7. Body Armor and Helmets from Starship Troopers, Planet of the Apes (2001), and Firefly
Most of the military gear made for Starship Troopers was re-painted and re-used for a number of other productions, including the television show Firefly—Joss Whedon recycled Starship Troopers' Federation body armor for Alliance soldiers' uniforms—and the 2001 Planet of the Apes remake (director Tim Burton re-purposed Federation helmets for the ape SWAT team at the end of film).

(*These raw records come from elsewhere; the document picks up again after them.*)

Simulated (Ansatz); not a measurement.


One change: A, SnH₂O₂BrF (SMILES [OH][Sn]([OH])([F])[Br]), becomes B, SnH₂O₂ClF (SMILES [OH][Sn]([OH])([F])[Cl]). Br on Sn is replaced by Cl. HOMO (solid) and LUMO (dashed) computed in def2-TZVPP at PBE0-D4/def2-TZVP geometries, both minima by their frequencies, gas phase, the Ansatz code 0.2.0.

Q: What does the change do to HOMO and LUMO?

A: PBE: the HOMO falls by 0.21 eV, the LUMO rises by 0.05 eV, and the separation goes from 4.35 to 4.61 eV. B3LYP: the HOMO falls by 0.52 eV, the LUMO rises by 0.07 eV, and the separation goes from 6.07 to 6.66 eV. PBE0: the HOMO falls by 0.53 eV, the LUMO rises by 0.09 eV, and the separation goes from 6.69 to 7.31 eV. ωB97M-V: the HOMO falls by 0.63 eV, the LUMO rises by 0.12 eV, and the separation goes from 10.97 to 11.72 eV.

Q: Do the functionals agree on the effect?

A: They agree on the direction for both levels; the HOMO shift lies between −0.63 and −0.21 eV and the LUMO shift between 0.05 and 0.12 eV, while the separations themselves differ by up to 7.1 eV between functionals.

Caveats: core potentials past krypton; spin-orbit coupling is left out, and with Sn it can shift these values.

8. 1973 Oldsmobile Delta 88 from almost every Sam Raimi movie
Sam Raimi includes his very own 1973 Oldsmobile Delta 88 Royale in most of his movies, even if it is anachronistic. For example, it appeared in The Quick and the Dead, a Western set in the 1880s. According to Bruce Campbell, “Sam had [the car] stripped down and a wagon built on top of it.”
9. California license plate "2GAT123" from Beverly Hills Cop II, Training Day, Kiss Kiss Bang Bang, Role Models,Traffic, Mulholland Dr., Curb Your Enthusiasm, and many, many other movies
California no longer issues license plates in the "GAT" series, so movie productions keep using the plate because it's not tied to an actual identity or car. According to Curb Your Enthusiasm producer Bob Weide, "They're just prop plates that are used by a number of productions. The DMV puts certain number/letter combinations aside for this purpose. Any time you see a readable license plate in our show, it's a prop—slapped on the car by our propmaster."
Over the years, the "2GAT123" California license plate became as ubiquitous as the "555" phone number prefix, which is used for similar reasons, in movies and television.
10. A Newspaper from No Country For Old Men, A Murder of Crows, The Texas Chainsaw Massacre (2003), and a long list of TV Shows, including Modern Family, Married with Children, Scrubs, and Lucky Louie
For years, the same prop newspaper was used for a variety of movies and TV shows with the same recycled headlines and feature images. It featured a black-and-white photo of a woman with long thick hair and headlines that read, "She's 3rd Brightest But Hard 'Gal' To See" and "Compromised Housing Bill Sent to President for OK." According to Slate, the newspaper is from a small prop company in Sun Valley, California called the Earl Hays Press and was first printed in the 1960s. Movie and TV productions keep using the same prop newspaper because it's actually cheaper to pay $15 per prop than get legal clearance from an up-to-date New York Times or other real-life newspaper.